Ben Nadel
On User Experience (UX) Design, JavaScript, ColdFusion, Node.js, Life, and Love.
I am the chief technical officer at InVision App, Inc - a prototyping and collaboration platform for designers, built by designers. I also rock out in JavaScript and ColdFusion 24x7.
Meanwhile on Twitter
Loading latest tweet...
Ben Nadel at CFUNITED 2008 (Washington, D.C.) with:

Preventing Spam Bot Form Submissions With ColdFusion (Revisited)

By Ben Nadel on
Tags: ColdFusion

The other night, I was staring at my neighbor's lower-back tattoo when a new (to me) ColdFusion anti-spam technique popped into my head. I am sure that this is not new or unique, I just haven't explored this before. Until now, all of my ColdFusion-based Anti-Spam methodologies have resorted to CSS and TimeStamp-based tomfoolery. Well, I don't know if it was the graphical nature of my neighbor's sacral inkage, but suddenly I had the idea of using Images.

Images on a web page do not get loaded with the initial page request. Instead, as the HTML is rendering, the client makes subsequent requests to the server to load linked items like Images, Javascript files, and Style Sheets. Can we use this multi request paradigm to our advantage? I think so, at least with anyone who has a graphical browser.

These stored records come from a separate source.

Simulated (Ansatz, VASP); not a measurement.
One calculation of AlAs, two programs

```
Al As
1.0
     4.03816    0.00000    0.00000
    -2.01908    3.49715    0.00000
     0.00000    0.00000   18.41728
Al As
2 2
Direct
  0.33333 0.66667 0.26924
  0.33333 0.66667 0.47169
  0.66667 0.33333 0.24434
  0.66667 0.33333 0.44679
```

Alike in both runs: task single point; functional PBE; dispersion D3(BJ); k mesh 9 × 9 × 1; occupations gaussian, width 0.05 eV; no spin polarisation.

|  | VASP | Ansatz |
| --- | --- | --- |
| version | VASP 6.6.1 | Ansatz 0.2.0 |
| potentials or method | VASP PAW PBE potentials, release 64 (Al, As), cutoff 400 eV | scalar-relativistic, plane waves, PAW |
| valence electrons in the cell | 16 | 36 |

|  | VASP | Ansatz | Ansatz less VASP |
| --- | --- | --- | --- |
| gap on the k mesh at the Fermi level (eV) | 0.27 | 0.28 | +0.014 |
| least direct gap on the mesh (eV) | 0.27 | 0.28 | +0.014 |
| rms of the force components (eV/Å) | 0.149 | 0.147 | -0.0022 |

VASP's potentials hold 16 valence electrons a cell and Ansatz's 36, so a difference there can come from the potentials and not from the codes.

The idea here is that Spam Bots probably don't ever render the form pages they spam; most likely just grab the HTML and then use that to programmatically submit the form. Because they never render the HTML page itself, they never make subsequent requests to the server to load images, stylesheets, and the like.

That's where this new plan comes into play. On the form page, we have an image tag that pings a ColdFusion page which causes some ID-based flag to be set. This ID is then also submitted with the form. When the request gets processed, you then check to see if the both the flag and the form-submitted ID exist (and match). If they do, then it proves the HTML page was rendered and that it was most likely not a bot.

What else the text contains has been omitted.